Appearing at Oak Park's on Tuesday, Gov. Pat Quinn vetoed a gambling expansion plan that would've added five new casinos in the state and allowed slot machines at horse racing tracks. Full text of Senate Bill 1849.
Quinn, flanked by reporters in the school's playground, said his main concerns were about integrity and ethics in regulatory oversight process.
"I think I did the right thing. We're not going to have loopholes for mobsters in Illinois, and the bill that was on my desk was woefully deficient when it came to protecting integrity and honesty in the regulation of gambling in our state," he said.
Meanwhile, Mayor Rahm Emanuel issued the following statement on Quinn's decision: " ... Chicago loses $20 million a month and countless jobs to casinos in Indiana. Those jobs should be here in Chicago, supporting the families of our tradespeople and helping the entire city’s economic future.
"It is the responsibility of the Governor and all leaders in Illinois to stop this outflow of dollars and jobs," Emanuel added. "I spoke with the Governor this morning and we agreed, it cannot take another 20 years of discussion to draft and pass a bill that will be signed into law. I will continue to work relentlessly with all parties to pass a bill that will allow a Chicago casino to be built and implemented responsibly.”
Quinn's veto, carried out hours before a deadline that would've automatically turned the bill into law, wasn't much of a surprise. The bill's biggest sponsor, State Rep. Lou Lang (D-Skokie), was not immediately available for comment. However, Lang , “Gaming is a legal industry today and this bill does not recreate the wheel but simply allows a viable industry to grow and prosper."
In May 2012, the Illinois House of Representatives passed legislation that would have expanded gambling in the state, but fell short of veto proof majority by two votes. That bill was also rejected by Gov. Quinn.
The Sun-Times reports proponents of gaming will attempt to override the governor's veto later this year. “The governor’s action today is disappointing but predictable,” Lang told the Sun-Times.
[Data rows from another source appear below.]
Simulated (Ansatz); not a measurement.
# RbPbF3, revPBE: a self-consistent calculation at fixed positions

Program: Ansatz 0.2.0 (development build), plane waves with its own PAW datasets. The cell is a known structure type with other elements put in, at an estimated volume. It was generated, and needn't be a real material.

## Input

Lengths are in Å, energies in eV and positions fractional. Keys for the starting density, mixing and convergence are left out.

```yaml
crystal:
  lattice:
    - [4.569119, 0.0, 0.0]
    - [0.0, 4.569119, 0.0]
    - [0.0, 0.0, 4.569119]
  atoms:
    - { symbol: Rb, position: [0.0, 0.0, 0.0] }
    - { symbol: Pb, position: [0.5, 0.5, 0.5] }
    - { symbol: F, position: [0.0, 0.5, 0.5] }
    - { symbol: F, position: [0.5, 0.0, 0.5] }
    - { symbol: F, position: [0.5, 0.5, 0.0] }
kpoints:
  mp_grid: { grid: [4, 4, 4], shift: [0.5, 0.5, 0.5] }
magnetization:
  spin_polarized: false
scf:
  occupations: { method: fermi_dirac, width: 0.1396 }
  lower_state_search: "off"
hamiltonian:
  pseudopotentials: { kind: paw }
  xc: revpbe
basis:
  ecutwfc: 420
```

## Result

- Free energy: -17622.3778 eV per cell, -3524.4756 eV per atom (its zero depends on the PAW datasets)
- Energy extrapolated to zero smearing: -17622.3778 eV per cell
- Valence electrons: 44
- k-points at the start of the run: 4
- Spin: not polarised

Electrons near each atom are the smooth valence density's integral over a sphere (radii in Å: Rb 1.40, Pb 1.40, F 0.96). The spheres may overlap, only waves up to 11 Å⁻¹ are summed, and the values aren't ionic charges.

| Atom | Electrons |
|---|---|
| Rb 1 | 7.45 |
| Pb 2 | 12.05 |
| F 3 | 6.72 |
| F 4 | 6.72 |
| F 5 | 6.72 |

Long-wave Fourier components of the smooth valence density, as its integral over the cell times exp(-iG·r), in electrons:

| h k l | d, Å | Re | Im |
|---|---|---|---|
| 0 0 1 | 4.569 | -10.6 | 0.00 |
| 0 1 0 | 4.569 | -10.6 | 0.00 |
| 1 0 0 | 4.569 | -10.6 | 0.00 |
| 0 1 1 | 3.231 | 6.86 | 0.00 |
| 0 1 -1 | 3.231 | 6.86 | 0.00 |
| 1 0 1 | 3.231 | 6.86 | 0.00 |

For months, Quinn has warned about what he views as shortcomings in the bill, saying the measure would not provide enough oversight of casino operators and other gambling interests. The Democratic governor also has said that any gambling expansion should set aside a proper amount of money for education.
Instead, much of the revenue from expanding gambling would go to "other areas, such as agricultural programs and paying off some of the state’s billions in overdue bills owed to vendors, schools and providers," via Illinois Issues.
Proponents of the plan are vowing to override the veto, possibly as soon as legislators reconvene in Springfield this fall.
Shortly before the playground press conference, Quinn spoke with the Oak Park fourth-graders in a muggy classroom, quizzing the students on the origins of Roosevelt Road, extolling the virtues of staying active and quoting a verse from school namesake Henry Wadsworth Longfellow which reads "it takes less time to do a thing right, than it does to explain why you did it wrong."
It was a message he invoked again while explaining his stance on the gambling bill.
"If we do things wrong," he said, "we'll have a lot of explaining to do down the road."